Pages

Wednesday, September 25, 2019

Moby-Dick in Syracuse NY

This highly favorable review of Moby-Dick has been transcribed and reprinted before now, in Melville Reviews and Notices, Continued, Leviathan, Volume 13, Issue 1, March 2011, pages 88-115 at pages 100-101. As noted there, I found it in files of the Syracuse Daily Standard on Fultonhistory.com. An excerpt appears in the 2015 Melvilliana post, Rare appreciation of Moby-Dick, early and late. Believing that the Syracuse review deserves any chance to circulate and become better known, I present it here again, this time in full. (Eagle-eyed readers will catch the comma after "individuality" in the second paragraph, omitted in the 2011 article.)

Transcribed below from the Syracuse NY Daily Standard of November 24, 1851 which is still accessible on Fultonhistory.com, the great online collection of newspaper archives created and managed by Tom Tryniski.

Syracuse Daily Standard (Syracuse, New York) - November 24, 1851 via Fultonhistory.com

Syracuse Daily Standard (Syracuse, New York) - November 24, 1851 via Fultonhistory.com
Moby Dick; or the Whale; By HERMAN MELVILLE, Author of "Typee," "Omoo," "Redburn," "Mardi," "White Jacket." New York. Harper & Brother, 1851.

"Remarkable," is the adjective which, by general consent, is applied to all of Herman Melville's books. They deserve the epithet, and others less vague and satisfactory. Melville is a true genius, and impresses himself upon all that he writes. We do not know that he indulges himself in verse, but he is a poet and a dramatist, as well as a novelist and historiographer; and somehow in everything that he gives to the public, he illustrates his wonderful versatility,-- so that the reader hardly knows whether to admire him most as poet, dramatist, novelist or philosopher. This is the state of dubiousness with which we rise from the perusal of "Moby Dick." But it is a dubiousness that consists with keen delight, for seldom have we read a more fascinating book, or one that exhibits a wider scope of power, ranging from the most abstruse speculations of the philosopher, to the wildest imaginations of the poet. The story is one of intense interest, but we hardly know whether to regard Captain Ahab, or that great Sea-Satan, Moby Dick, the hero; and it matters little which, for power and daring and unconquerable energy are alike illustrated in both--the King of Leviathans hunted in his olden seas, and the hardy whaleman urged on to the chase by a monomania that makes himself at once terrible and sublime.

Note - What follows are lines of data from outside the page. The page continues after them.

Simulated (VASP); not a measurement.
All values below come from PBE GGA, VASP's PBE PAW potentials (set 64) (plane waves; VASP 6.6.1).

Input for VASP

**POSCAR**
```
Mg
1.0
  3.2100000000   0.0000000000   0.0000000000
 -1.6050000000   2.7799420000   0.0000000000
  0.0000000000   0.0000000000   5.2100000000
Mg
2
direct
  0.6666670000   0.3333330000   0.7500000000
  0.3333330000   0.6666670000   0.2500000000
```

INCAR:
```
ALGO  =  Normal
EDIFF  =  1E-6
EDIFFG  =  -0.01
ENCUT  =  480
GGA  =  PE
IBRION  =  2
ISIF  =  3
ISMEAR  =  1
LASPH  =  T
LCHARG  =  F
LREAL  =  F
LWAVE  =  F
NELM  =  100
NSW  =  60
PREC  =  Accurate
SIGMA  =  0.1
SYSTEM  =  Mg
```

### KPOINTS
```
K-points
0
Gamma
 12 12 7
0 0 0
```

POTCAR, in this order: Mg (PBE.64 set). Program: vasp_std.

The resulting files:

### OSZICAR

There are other characters that will arrest the reader's attention, for their vivid individuality, and as illustrations of Melville's powers of delineation. Among them we may mention the Parsee, Starbuck, Stubbs, and poor Pip, the crazed witling, all of whom stand out distinct and life-like, under the graphic power of a master's pen. In richness and boldness of coloring, whether he is portraying scenery or men, describing a chase for a whale, the revel in the forecastle, or the self-communion of a strong spirit marked and wrenched by fate or circumstance, the author of "Moby Dick" has scarcely an equal and no superior. We venture to predict, that among the prolific issues of the American press, this year, none will take hold of a wider and more speedy popularity, or more successfully maintain its place in the affections of the reading public, than this last production of Herman Melville.

(For sale by L. W. Hall.)
The unsigned review of Moby-Dick in the Syracuse Daily Standard appears on page 2 of the November 24, 1851 issue, along with "Literary Notices" of Florence, the Parish Orphan by Eliza Buckminster Lee and the 1852 Ticknor, Reed and Fields edition of Sir Roger De Coverly. The front page features a mocking treatment of The Second National Woman's Rights Convention in October, reprinted from the Sunday Times and Noah's Weekly Messenger, titled "The Merry Wives of Worcester." According to the masthead, the Syracuse Daily Standard was then published by "Agan and Summers," meaning founder and political editor Patrick H. Agan in partnership with journeyman printer and abolitionist Moses Summers.